Addressing infringement of a method claim by one or two actors, the U.S. Court of Appeals for the Federal Circuit vacated a district court’s grant of summary judgment of no infringement, but in doing so found no direct infringement and remanded on indirect infringement for consideration under its recent en banc decision in Akamai. Move, Inc. v. Real Estate Alliance Ltd., Case No. 12-1342 (Fed. Cir., Mar. 4, 2013) (Lourie, J.)

Real Estate Alliance Ltd. (REAL) holds a patent relating to methods for locating available real estate property using a zoom-enabled map. The claim required creating a database of available real estate properties; displaying a map of a geographic area; selecting a first area having boundaries within the geographic area; zooming into the first area to display a more detailed view of the selected first area; displaying the zoomed area; and then allowing further selecting, zooming and displaying of additional areas within the first selected area. In a prior Federal Circuit appeal, the court construed the “selecting” steps to mean “the user or a computer chooses an area having boundaries” and excluded from the term the scenario where “the computer updates certain display variables to reflect the selected area.” On remand from the first appeal, the district court granted summary judgment of no infringement because defendant’s “Search by Map” or “Search by Zip Code” website functions did not perform the selecting steps of the claims. Users performed the selecting step by entering a zip code or clicking on a city or neighborhood name. Move’s systems merely displayed the results of the selection for the user to view. The district court also concluded that Move’s systems were not liable for joint infringement because Move did not exert direction or control over the users performing the selecting step. REAL appealed again to the Federal Circuit.

The Federal Circuit affirmed the finding of no direct infringement, concluding that Move did not perform each step of the method claim and so Move alone did not directly infringe. Users of Move’s system may have performed the selecting steps, but Move did not exercise direction or control over them. Thus, a user’s use of Move’s website did not result in direct infringement under a joint actor theory of liability.

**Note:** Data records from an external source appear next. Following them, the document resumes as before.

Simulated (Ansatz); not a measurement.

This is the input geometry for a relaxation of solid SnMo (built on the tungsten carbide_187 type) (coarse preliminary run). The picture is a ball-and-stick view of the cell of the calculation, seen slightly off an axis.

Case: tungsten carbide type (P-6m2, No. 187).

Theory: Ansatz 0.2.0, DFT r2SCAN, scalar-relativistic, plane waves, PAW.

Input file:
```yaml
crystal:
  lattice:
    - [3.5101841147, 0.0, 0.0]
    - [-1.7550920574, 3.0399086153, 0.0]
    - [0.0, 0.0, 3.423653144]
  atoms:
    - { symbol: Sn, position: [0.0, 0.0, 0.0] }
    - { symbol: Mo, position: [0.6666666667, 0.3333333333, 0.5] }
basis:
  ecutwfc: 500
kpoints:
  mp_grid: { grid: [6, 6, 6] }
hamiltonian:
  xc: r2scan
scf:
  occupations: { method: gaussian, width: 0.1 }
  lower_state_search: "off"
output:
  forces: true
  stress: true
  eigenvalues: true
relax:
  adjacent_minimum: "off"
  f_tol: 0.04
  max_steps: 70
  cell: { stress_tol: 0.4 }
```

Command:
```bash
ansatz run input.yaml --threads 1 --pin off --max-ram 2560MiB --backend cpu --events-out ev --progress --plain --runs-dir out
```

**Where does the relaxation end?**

The Federal Circuit, however, did find that the district court legally erred by not analyzing inducement under § 271(b) in light of the Federal Circuit’s recent guidance provided in en banc Akamai decision. Akamai clarified that all the steps of a method claim must be performed in order to find inducement, but that it is not necessary to prove that all steps were performed by a single actor. The Federal Circuit remanded the case for the district court to consider whether all of the claimed steps were in fact performed and whether Move knew of the asserted patent and performed or knowingly induced performance of the steps of the claim methods.